I was born into a family that utterly lacks the map gene. There isn't one of us with an innate sense of north versus south or even a passable facility with an atlas. Instead we ask for directions constantly, arrive late as a way of life, and discuss purchasing car GPS systems that tell you exactly where to go (I want one!).

In my own case, I conveniently married a man who, as far as I can tell, has the world's greatest navigational skills. Not only that: ever since I accidentally steered his secondhand Honda over a curb on our third date, Ted has generally been willing to do all the driving. In return, it's my job to keep the beasts in the backseat happy and to provide food and games for all.

Back in the days of leaky sippy cups and stops for diaper changes, I can't say our car time ever qualified as a vacation. But now that our children, Asa and Nell, are 11 and 9, I actually welcome a long stretch on the road with them. When else do we all sit together for hours and hours, playing the same silly games we always have, devouring snacks out of Baggies, fiddling with Ted's iPod, and nodding off whenever we like?

In my decade as rolling entertainment director, I've discovered that our kids feel little need for me to vary the routine. And so our oddball traditions rule: We nibble continually, alternating between the surpassingly sweet and the somewhat nutritious. For the latter category, I recommend a visit to the supermarket sushi counter for edamame in the pod, California rolls, and, if your grocery happens to have an Asian bent, teriyaki-flavored nori (roasted seaweed strips, which my kids munch like chips).

As we go, the gravelly voice coming out of our car speakers is almost certainly E. B. White's, reading Charlotte's Web. Our driver, you see, finds audiobooks headache-inducing, with this one flawless exception. While White reads, we mouth the sentences with him. (Download the book at, and you may never need another.)

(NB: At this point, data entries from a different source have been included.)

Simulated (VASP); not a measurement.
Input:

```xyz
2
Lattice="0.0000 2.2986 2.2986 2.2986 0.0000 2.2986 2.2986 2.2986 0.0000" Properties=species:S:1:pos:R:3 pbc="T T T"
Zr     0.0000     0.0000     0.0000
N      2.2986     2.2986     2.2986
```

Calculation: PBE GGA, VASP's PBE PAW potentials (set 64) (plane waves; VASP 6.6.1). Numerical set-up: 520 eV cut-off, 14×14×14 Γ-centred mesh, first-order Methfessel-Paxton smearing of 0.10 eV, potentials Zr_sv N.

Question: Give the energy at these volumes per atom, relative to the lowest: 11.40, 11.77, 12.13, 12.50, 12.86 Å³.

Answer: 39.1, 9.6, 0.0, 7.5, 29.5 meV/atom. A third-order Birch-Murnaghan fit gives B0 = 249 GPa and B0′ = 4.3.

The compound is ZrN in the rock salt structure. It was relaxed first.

At least once every road trip, I attempt my own School of Rock session, blasting the Rolling Stones, Jonathan Richman, the B-52's, and Johnny Cash until both kids scream for silence. Inevitably, the Game Boys get pulled out, as do other travel toys. We also play the alphabet game, a race to spot all the letters in order from A to Z outside the car windows. It's dizzyingly fast, until you hit J, Q, and X. Then we move on to Name That Tune, which, we long ago discovered, even pre-verbal people love.

We have yet to succumb to a car DVD player or even headphones. I'm sure that's all around the next bend. Don't ask me exactly where we're going; I'm just glad we're not there yet.